We passed the Lido, Venice’s beach island, where locals and tourists alike lounge around in the sun. The Giudecca, where we’d later sit to eat risotto and tiramisu; Murano and Burano off in the distance. Eventually we exited Italian waters toward a completely unknown and unplanned adventure.

Buildings of Rovinj

Being my mother’s daughter, I scoured the guide on our way, while my traveling friend napped contentedly. Rovinj—or Rovigno to Italians—a tiny town built on a hill directly on the coast of the Adriatic on the very northernmost part of the long Croatian border, was our destination. It is terracotta in color, led by a prominent tower rising above the town, and a fishing village still dependent on the sea. With nearby farms just inland, Rovinj, and Istria in total, are being noted as the Slow Food capital of the region. Slow Food, a movement started by Carlo Petrini years before, celebrates a slower approach to gastronomy: small, diversified farms, artisanal crafting of products, fair prices for the freshest of ingredients, a respect for the land, and an appreciation for foods prepared to highlight the true expression of their taste and place.  While initially fueled by a protest against a McDonald’s being built next to the Spanish Steps of Rome, the movement has grown to exemplify the celebration of simple, fresh food prepared with reverence and integrity. Chefs and restaurateurs like Alice Waters, of Chez Panisse, and Dan Barber, of Blue Hill at Stone Barns, have taken this philosophy and made it a true way of life in an effort to return to a relationship with food that our grandparents may recognize.
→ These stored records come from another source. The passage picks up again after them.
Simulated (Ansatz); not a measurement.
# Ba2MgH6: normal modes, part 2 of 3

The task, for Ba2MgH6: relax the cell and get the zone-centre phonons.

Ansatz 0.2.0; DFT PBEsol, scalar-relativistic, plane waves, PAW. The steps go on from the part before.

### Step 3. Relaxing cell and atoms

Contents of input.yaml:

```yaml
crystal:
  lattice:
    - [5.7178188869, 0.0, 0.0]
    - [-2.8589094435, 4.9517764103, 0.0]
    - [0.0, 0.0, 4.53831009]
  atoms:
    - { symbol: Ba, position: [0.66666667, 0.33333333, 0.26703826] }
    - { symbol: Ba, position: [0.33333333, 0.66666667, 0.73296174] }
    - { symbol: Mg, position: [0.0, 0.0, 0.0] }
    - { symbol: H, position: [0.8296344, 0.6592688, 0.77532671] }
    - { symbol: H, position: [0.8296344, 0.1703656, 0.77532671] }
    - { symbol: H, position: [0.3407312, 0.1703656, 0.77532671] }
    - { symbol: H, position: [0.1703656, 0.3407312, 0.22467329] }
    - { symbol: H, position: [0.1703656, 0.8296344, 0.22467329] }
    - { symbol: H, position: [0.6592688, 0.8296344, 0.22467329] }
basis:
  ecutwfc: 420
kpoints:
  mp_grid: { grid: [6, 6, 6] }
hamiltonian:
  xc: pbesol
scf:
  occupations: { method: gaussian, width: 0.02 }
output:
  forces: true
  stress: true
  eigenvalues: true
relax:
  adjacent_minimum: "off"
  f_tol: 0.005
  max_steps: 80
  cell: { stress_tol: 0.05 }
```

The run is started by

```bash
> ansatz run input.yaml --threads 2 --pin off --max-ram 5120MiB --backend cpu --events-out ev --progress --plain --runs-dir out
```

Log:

Fisherman pooling the day's catch

The ferry stopped at two ports before ours. Like Goldilocks, we felt that the first was too small, the second, too commercial, but the third, the port of Rovinj, was just right. We disembarked, walked the length of the dock, and were welcomed into a sardine festival. With hanging lights strung along the waterfront brightening the evening, tents and tables set up, and grills fired, Rovinjians were lined up for the fresh, local fish. Was I in heaven? Where was I? Talk about making a winning move in the first play. I love sardines.

Cafes, restaurants, and sardine eaters line the rocky coast

We scurried off to find shelter and lose our bags, planning to return to eat dinner. The slim streets of Rovinj are made of blocks of Istrian stone, the same stone that the city of Venice is built on. The white, smooth blocks connect building to building on meandering walking paths. Above you rise ancient stone buildings with working shutters, clothes lines linking the windows of neighbors, and warm light coming from open doors and windows. Our Lonely Planet guide leads us to Dario, of Casa Garzotto, whose bed and breakfast they recommended highly.

Istrian stone paths and terracotta buildings

Dario and his girlfriend, young, attractive, thirty-somethings are found in their well-lit café, where they apologetically tell us they have no vacancies. However, they have a friend that also rents an apartment, and Dario runs off to find her while we enjoy cappuccinos and our good luck.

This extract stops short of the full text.